Great Performers: Jessye Norman
When the world lost Jessye Norman on September 30, at the age of 74, it lost one of the great voices of recent times: rich, full of colour, flexible and infinitely expressive. As an artist, Norman was aware of her worth and she was every inch the diva.
Read more…Like many of her African-American colleagues – from Marian Anderson to Kathleen Battle, via Leontyne Price, Jessye Norman discovered her voice as a girl, singing in church. The instrument, even then, was supremely flexible and during her professional career she sang a remarkably broad repertoire, making her very difficult to define and characterise as a singer. She could embrace lyric roles like Mozart’s Figaro Countess or the airiest of French mélodie but could also storm the heights of Wagner and Richard Strauss. And she could move from the soprano repertoire down into mezzo territory – here was a singer who could sing Offenbach's Hélène or Richard Strauss's Four Last Songs but also Bizet's 'Carmen' or Mahler's 'Das Lied von der Erde'. Some people claim Norman as a 'Falcon', essentially a singer with a mezzo-soprano timbre but with the ability to soar up into the more dramatic soprano range. But, as she once said, 'pigeonholes are for pigeons'!
As with many American singers, she established her career in Europe. Following a win at the ARD Music Competition in Munich in 1968 (when she was 23), she was given a contract by the Deutsche Oper in Berlin and here she learned her craft – one of her first major roles with the company was Elisabeth in Wagner's 'Tannhäuser'. Soon after she made her Italian debut at La Scala as Verdi's Aida. She wouldn't make her US debut until 1982, but by then she was a major star in the operatic firmament, and she could choose her own roles. And, typically, she embraced a very diverse repertoire.

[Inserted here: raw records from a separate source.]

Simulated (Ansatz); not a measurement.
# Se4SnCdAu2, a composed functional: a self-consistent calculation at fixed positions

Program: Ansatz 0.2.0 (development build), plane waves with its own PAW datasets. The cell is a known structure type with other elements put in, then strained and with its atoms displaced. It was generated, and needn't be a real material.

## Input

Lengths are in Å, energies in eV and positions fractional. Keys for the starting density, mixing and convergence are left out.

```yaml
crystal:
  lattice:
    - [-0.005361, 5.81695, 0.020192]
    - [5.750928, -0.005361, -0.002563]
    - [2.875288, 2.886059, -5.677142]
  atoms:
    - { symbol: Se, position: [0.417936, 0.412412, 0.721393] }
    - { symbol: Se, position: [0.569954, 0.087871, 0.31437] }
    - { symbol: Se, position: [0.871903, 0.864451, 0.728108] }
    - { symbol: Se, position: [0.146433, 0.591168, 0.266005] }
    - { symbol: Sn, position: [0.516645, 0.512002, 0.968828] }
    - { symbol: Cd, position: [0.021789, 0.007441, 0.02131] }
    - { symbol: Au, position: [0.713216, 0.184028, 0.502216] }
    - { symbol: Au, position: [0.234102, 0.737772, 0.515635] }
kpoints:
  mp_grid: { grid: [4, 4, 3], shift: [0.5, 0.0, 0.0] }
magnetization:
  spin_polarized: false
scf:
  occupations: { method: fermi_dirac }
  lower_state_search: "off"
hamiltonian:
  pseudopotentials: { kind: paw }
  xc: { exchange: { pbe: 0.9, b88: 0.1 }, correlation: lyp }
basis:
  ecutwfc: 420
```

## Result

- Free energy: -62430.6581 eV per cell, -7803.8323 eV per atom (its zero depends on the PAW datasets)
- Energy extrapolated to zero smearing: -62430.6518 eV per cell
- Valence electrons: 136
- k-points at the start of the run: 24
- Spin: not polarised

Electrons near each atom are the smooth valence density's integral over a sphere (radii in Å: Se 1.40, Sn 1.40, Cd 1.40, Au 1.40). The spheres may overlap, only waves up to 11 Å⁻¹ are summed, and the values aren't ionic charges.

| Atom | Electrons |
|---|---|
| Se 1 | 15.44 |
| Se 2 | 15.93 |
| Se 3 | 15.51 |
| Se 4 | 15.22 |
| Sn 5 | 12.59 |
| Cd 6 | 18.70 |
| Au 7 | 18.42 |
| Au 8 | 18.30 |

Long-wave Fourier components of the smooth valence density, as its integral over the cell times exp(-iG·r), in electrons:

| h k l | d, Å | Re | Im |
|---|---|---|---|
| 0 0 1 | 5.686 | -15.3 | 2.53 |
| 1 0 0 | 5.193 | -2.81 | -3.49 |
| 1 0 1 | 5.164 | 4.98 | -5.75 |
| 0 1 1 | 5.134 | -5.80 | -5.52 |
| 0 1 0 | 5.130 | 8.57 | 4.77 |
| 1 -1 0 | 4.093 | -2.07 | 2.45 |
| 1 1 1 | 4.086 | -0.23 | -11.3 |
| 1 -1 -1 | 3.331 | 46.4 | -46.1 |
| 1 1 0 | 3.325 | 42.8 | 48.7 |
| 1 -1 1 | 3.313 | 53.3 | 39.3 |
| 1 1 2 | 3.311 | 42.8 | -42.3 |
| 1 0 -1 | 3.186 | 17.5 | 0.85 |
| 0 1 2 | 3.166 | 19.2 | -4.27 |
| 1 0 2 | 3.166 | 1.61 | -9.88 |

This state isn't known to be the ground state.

Norman, for much of her career, kept the various strands of her art in equal balance: opera, oratorio and, particularly song, where she always maintained a link to her roots in recital by throwing in a few spirituals at the end and vesting an extraordinary aura over her audience. (She was one of very few 'classical' singers who could silence and entrance a huge general audience – say at the Olympics or some vast stadium event – with an unaccompanied spiritual.) She also embraced more popular song and jazz with considerable success. Late in her career she enjoyed working solo or in small ensembles with major directors and choreographers in concerts that came closer to 'happenings' – her close friend Robert Wilson staged Schubert's Winterreise for her and achieved, with minimal movement, a thing of wonder and tremendous power.
Norman was a keen and prolific recording artist, with the bulk of her catalogue entrusted to Philips and EMI (now Warner Classics) and she worked with the greatest conductors of her time. With Sir Colin Davis she'd sing everything from Mozart to Berlioz and Tippett, with Claudio Abbado it was Mahler, with Sir Georg Solti and James Levine it was Wagner, with Seiji Ozawa she left a memorable, if slightly idiosyncratic Carmen, with Bernard Haitink we have her Leonore ('Fidelio') and with Herbert von Karajan a single example – Isolde's Liebestod. In the song repertoire, she learned much from her regular partners – Dalton Baldwin, magnificent in the French song repertoire, and with Geoffrey Parsons, the German song literature, and as with many singers, Norman had a long and fruitful musical partnership with the conductor and pianist James Levine.
If one had to single out just a handful of Jessye Norman's recordings, I'd opt for her quite overwhelming assumption of Queen Dido in Purcell's opera – 'authentic' in approach it is not, but in spirit, it's extraordinary: her Farewell is torrential in the beauty and richness of tone, and the sheer regality of her characterisation. I'd also have to have an example of her in Mahler's 'Das Lied von der Erde' (another song of farewell), her 'Abschied' is magnificent and alive to every twist and turn of the poetry. Stravinsky's Jocasta, a truly tragic figure, was a central creation for her and, in her voice, the Latin language breathes anew. But for a single example of the Jessye Norman craft, it would have to be Richard Strauss's Four Last Songs, recorded with Leipzig's Gewandhausorchester and Kurt Masur, and released in 1983, when it won numerous awards including a Gramophone Award. It is very slow, but she has the technique (and lungs) to manage it, and in the final song, 'Im Abendrot' (another farewell), she rides Strauss's huge orchestra with ease, indeed she almost appears as another instrument in the composer's fabulous tapestry of sound, the Leipzig players rewarding their colleague with playing of astounding subtlety. This is perhaps the kind of voice Strauss had in mind when he wrote these songs (he had Kirsten Flagstad in mind and she gave the premiere). Had he heard Jessye Norman, Strauss would, one imagines, have nodded in approval and, perhaps, shed a tear at the beauty and range of her performance.